A business colleague passed away this week, and the wake is Friday. Great guy, took great care of me on the business end, and I'd consider him a friend. In situations like this, usually I'll send a floral arrangement from the company and a card from me personally. I ordered flowers today, and when I gave the invoice to my controller she told me that the obituary had the standard "in lieu of flowers" line, and that she thought that meant they didn't want flowers, and it would be rude to send them. I was always under the impression that it meant either/or, but I'm letting this bother me. Is there any "official" etiquette relating to this?
Well usually "in lieu of flowers" sets up for something they would prefer you rather spend the money of flowers on. Like in lieu of flowers a donation can be made to such and such charity. FYI, "in lieu of" does not mean either/or, it means in place of, instead of.
Flowers die. Contribution in lieu of flowers does a lot more good. Respect his and his family's wishes.
Maybe I'm more out of touch than I thought. I always thought flowers were a nice visual display of respect and adoration for the deceased. Just hard to imagine a funeral with no flowers...

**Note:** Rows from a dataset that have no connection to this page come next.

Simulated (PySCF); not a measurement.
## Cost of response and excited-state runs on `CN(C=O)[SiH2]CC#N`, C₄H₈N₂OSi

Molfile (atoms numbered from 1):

Maybe they've already arranged for flowers they want to be delivered and arranged therefor they do not need additional ones to clutter things up. Hence the request they made. If you're that adamant about it despite the family's request then your feeling are probably more important than the deceased family's :up:
I don't think sending flowers in this situation will get anyone that butt hurt. Honest mistakes happen and I'm sure you won't be the only one. It's still a nice sentiment. Edit: I think the family will have things to worry about other than who didn't read the obit carefully.
People use the in lieu of to support an organization that either meant something to them or to the deceased. We asked for donations to Hospice because the work they did was very supporting to us when dealing with my parents. We were grateful to those that sent flowers because we know no everyone sees the obituary. It wasn't at all inconsiderate. Mom would have been thankful for the remembrance.
Adamant? Really? I'm the opposite of adamant. I'm open to the idea that I'm wrong. I even conceded that maybe I'm out of touch. But you don't really want to help, do you? For some reason it makes you feel better to be a condescending cunt and throw judgements around like it's your job.
If it's too late to cancel the flowers, maybe you can send them anyway and do the donation in addition to them.
Thanks for the responses everybody. I'm not going to cancel the flowers, but I'll make a donation to the memorial fund also. I guess I'll have to re-think it going forward.
True......I guess it is just flowers after all Been a long morning of dealing with people that refuse to listen to instructions so I'm a little cranky
I see this every day in my job and it is becoming increasingly more common to see requests for a specific donation "in lieu of" flowers. It's because there would just be too many flowers to deal with. Some still send flowers, but most make a donation and send a condolence card saying a donation has been made in the deceased's name to the requested charity.
When I have an employee's relative pass away, I have a memorial stone sent to the employee's home or the funeral home. It makes a great addition to landscaping and we have been sending them for several years now. Plants die and realistically, it is a large pain to have to transport the vast amount of arrangements that get sent to a funeral home. I will say this... The amount of appreciation that you get from an employee for sending an arrangement is worth it's weight in gold.
Usually the family has arranged floral arrangements if they are desired. I've found that if the obit states "in lieu of flowers . . .", the family has decided that there already will be enough flowers and more would be a waste, in addition to adding the family's burden of moving/disposing of the arrangements afterward. There is also the possibility of a family member's allergies to certain flowers. I try to follow the obit's suggestions, unless it tries to instruct me how to vote.
I've told Sam that in lieu of a funeral just put me in a burlap sack and toss me in the Chesapeake bay and let the crabs eat me. I figure it's a nice payback for all of them I've eaten. Throw a small kegger for all the people that hated me and let everyone talk shit in one place.